Object: Haida sphinx
Location:  The British Museum Room 26 (North America)

I pored through the Museum’s digital collection for an object about how colonization rested on ways of ‘seeing’ the land. I had objects in mind, like a surveyor’s chain or camera. The museum does not hold such objects, so instead I looked for traces of ‘surveying’, like paintings or photographs. I learned that little in the collection depicts White presence in 19th century Canada; any objects that do – like photographs of White men in front of totem poles – are almost without exception “Not on display.” After hours reading the words “Location: Not on display”, the mantra became a question about how British colonization is “not on display” and, inversely, how the colonial project required the “display” of land and life through technologies of measurement and representation.
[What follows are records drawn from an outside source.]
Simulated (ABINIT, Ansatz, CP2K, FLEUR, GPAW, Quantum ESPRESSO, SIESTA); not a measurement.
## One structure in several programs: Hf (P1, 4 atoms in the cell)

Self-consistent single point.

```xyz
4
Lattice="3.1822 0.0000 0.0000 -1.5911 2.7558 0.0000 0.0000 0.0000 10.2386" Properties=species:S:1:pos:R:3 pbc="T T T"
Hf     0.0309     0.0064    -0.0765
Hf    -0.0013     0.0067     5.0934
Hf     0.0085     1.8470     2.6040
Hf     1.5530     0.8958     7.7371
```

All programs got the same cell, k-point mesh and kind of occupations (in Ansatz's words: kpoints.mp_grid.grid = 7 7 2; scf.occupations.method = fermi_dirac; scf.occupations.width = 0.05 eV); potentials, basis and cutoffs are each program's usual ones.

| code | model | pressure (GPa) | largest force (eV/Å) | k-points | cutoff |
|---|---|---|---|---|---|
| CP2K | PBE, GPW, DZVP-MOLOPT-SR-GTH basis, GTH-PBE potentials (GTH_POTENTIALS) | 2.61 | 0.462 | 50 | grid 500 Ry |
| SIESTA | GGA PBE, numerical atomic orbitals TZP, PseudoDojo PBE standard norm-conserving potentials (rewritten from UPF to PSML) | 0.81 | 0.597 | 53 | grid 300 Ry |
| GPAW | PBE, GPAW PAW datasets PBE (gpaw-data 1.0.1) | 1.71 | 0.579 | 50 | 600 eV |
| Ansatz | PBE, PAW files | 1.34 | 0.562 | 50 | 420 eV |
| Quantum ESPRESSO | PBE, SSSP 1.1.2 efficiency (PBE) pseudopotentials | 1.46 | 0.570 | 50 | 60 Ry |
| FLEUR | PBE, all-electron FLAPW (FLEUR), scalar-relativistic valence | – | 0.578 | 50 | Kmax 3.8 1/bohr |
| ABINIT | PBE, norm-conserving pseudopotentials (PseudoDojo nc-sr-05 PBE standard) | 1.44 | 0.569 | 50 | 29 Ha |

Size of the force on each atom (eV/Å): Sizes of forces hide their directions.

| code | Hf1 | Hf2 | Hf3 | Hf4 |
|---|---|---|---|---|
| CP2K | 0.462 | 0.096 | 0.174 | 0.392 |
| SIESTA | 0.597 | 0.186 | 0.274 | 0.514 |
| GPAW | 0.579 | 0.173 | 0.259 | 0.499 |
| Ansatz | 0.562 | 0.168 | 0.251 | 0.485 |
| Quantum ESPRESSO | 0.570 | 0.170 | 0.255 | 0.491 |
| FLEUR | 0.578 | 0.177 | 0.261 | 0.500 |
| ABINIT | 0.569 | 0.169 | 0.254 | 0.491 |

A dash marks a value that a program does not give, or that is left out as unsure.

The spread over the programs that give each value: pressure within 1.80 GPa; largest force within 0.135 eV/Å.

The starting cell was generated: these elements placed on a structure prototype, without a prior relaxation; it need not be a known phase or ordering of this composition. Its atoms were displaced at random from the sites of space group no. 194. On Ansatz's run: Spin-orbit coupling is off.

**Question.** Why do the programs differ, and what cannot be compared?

The object I chose stands apart from the Museum’s “British Columbia” collection because it contains a visible trace of the White colonial project. The object is a pine carving of a sphinx, made by Simeon Silthda, a Haida man, found in a house in a deserted village in present-day Haida Gwaii. Silthda carved it based on a picture of a sphinx in an illustrated Bible, shown to him by a ‘Reverend Wm. Collison’, between 1874 and 1878. Collison, an Anglican missionary born in Ireland, was one of the first missionaries to work among the Haida in the late 1870s. The object and the description invite us to imagine Collison showing Silthda an illustrated Bible, and Silthda choosing, from among of all the illustrations, to reproduce a sphinx. The object seems to collapse space and time. It seems to connect an island off the northwest coast of North America to Europe while at the same time linking the Haida Nation to a figurative representation of European myths of origin (the Sphinx being a central motif of the Renaissance imagination of a European history rooted in the Ancient Greeks and Romans). It holds traces of the bodies through which the spatial and temporal condensing of colonialism took place: we see both the Haida carver who made the object and the Irish missionary who showed him the drawing it was based on. I want to explore how this object contains traces of colonial technologies of representation that in turn help us to understand processes of dispossession.

The museum is a technology of representation that can be scrutinized as producing the objects it displays. Like all archives, the museum filters – some objects are kept, others are left out ‘in the world’. The physical limits of the museum provoke a further filtering through decisions about what is ‘on display’. In comparing what is ‘on display’ to what is ‘not on display’, a question arises about how the agency underpinning the colonial project is erased, as what is ‘on display’ shows almost nothing of the White people who occupied the land and collected ‘objects’ for posterity. All the remaining objects are ‘things’ made by Indigenous people that are represented on the Museum’s website as ‘from’ the Haida, Nisga’a, and so on. It is only by reading the names of the collector or donor that the colonial context becomes visible – the hands that moved these objects from Haida territory through a chain of title to rest in the vaults of the British Museum. The fact that this project is restricted to objects ‘on display’ invites thinking about the ‘British’ being represented (and hidden) through the ‘British Museum’.